Apparently a lingering aroma from a previous deer kill, below his lofty location, caught the attention of a mother wolf and her quintet of adolescent offspring. The wolf gang gathered just below where he was sitting, paid him no attention, and milled around for some time, sniffing about and licking bloody dregs off the forest floor.

Normally traveling in single file, they eventually departed. This time though, the special six-pack spread out side by side, and made a sweep of the area in case a morsel had been missed while fading into obscurity of the woods.
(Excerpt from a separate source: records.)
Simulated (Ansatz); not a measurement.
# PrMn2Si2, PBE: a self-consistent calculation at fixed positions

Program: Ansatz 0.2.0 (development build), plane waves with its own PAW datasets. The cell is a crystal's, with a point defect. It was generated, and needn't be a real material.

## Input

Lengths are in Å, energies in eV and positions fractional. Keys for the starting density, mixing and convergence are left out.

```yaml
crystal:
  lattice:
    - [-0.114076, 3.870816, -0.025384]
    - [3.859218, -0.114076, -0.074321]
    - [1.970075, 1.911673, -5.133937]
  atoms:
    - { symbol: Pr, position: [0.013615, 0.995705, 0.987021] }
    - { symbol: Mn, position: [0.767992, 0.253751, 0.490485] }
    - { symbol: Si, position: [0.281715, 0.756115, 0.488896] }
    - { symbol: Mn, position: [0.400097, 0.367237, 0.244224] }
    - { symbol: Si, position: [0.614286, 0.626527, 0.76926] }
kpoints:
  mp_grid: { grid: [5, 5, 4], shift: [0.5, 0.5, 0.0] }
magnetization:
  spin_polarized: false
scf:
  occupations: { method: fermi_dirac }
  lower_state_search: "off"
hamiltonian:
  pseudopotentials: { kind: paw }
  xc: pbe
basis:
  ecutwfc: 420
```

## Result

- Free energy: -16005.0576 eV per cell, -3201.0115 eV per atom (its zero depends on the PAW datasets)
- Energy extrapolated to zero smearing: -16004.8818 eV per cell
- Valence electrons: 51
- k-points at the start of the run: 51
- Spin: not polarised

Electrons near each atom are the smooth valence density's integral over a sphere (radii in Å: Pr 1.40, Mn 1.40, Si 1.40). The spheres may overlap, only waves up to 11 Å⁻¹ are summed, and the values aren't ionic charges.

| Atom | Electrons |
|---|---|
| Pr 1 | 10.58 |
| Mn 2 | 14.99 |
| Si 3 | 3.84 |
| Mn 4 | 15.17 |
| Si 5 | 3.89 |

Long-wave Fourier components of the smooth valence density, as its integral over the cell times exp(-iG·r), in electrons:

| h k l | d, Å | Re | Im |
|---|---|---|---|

To observe an up-close occasion with these warriors of the wilderness is rare. And, to be a privy to such a wild encounter may be a once-in-a-lifetime happening, although living in the forest every day, never say never.

In this great bountiful wilderness we surely want to give thanks at this time, and every day hence for our infinite number of blessings: like wives and husbands…kids and grandkids…grandmas and grandpas…sisters and brothers…aunts, uncles and cousins…good friends and neighbors…cabins and homes…earth and heaven…blue skies and gray…breezes and calm…stars and the moon…aurora and rainbows…sunrise and sunsets…fresh air and clear waters…ripples and waves…ice and snow…sights and smells…hoots and howls…hills and valleys…birch, maple and pine…buds, flowers and plants…trails and trekking…campfires, tents and fun…fishing and hunting…skiing and sledding…deer and moose…bears and wolves…fox and hares…martens and mink…chipmunks and squirrels…eagles, hawks and osprey…loons and partridge…ducks and geese…owls and ravens…bees, birds and bugs…and everything else in this magical northern kingdom. We are eternally grateful.

Keep on hangin’ on, and savor your time with family and friends, turkey and trimmings.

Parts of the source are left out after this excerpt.